U.S. Supreme Court Decision On Florida Death Penalty Could Affect Georgia

Updated: 6 months ago.
Advocates for prisoners and the disabled are calling a U.S. Supreme Court decision issued Tuesday as one of the most important for their cause since 2002 – and one that could have immediate ramifications for Georgia’s death penalty. (Photo: courtesy Georgia Department of Corrections)

Advocates for prisoners and the disabled are calling a U.S. Supreme Court decision issued Tuesday as one of the most important for their cause since 2002 – and one that could have immediate ramifications for Georgia’s death penalty.

In 2002 the court made it clear in a Virginia case that no state may execute the intellectually disabled. Tuesday’s ruling in a Florida case picks up where Atkins v. Virginia left off, making it a little clearer who counts as intellectually disabled.

For the first time, the justices said that a state has to consider more than an arbitrary IQ cut-off. Florida has, until now, refused to review any evidence about a defendant’s purported intellectual disability unless she/he scored 70 or below on an IQ test.

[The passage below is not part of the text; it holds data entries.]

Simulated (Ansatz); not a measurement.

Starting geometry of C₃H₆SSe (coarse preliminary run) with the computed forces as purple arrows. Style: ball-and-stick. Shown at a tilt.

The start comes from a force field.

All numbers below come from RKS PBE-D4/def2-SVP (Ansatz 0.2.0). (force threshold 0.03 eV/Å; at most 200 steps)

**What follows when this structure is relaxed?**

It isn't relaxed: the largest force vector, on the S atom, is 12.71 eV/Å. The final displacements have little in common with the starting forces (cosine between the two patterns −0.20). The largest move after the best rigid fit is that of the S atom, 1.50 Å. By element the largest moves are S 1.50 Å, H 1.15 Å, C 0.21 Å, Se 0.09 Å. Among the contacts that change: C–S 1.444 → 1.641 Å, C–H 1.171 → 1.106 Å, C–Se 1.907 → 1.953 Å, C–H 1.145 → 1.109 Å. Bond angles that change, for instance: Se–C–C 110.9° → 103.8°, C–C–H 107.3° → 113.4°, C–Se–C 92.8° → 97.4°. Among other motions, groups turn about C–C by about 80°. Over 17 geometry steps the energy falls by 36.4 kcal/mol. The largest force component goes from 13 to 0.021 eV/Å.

But for advocates of prisoner’s rights, including Mercer University law professor Sarah Gerwig, the Florida decision is also a breakthrough in the way the justices discuss the topic of intellectual disability itself.

“In Atkins v. Virginia, the terminology they used was uniformly ‘mental retardation.’ And since then, our understanding of intellectual disability has evolved to the point that that terminology is no longer socially acceptable,” she said.

In contrast, Tuesday’s opinion favors the term “intellectual disability,” and that shift is “emblematic of a deeper understanding of the issue,” Gerwig said.

The Florida case could alter the fate of Warren Lee Hill, a Georgia death row inmate who faces execution despite the fact that all seven experts who have evaluated him believe he is intellectually disabled.

“Gosh, I really hope this is helpful for Warren Hill,” Gerwig said, though Georgia’s law is considerably different than Florida’s.

“Georgia’s problem is not this arbitrary cut-off, but our high, high burden of proof. The intellectually disabled defendant has to prove beyond a reasonable doubt that he is too disabled to be executed,” she said.

Although the Georgia procedure is different, Gerwig hopes that Hill’s defense team will be able to draw compelling analogies between Florida’s strict cut-off and Georgia’s strict burden of proof.

“This is a question of human dignity,” Gerwig said, echoing language in Tuesday’s Supreme Court opinion. “Really there’s no penological interest in executing someone who may or may not have fully understood the consequences of their actions.”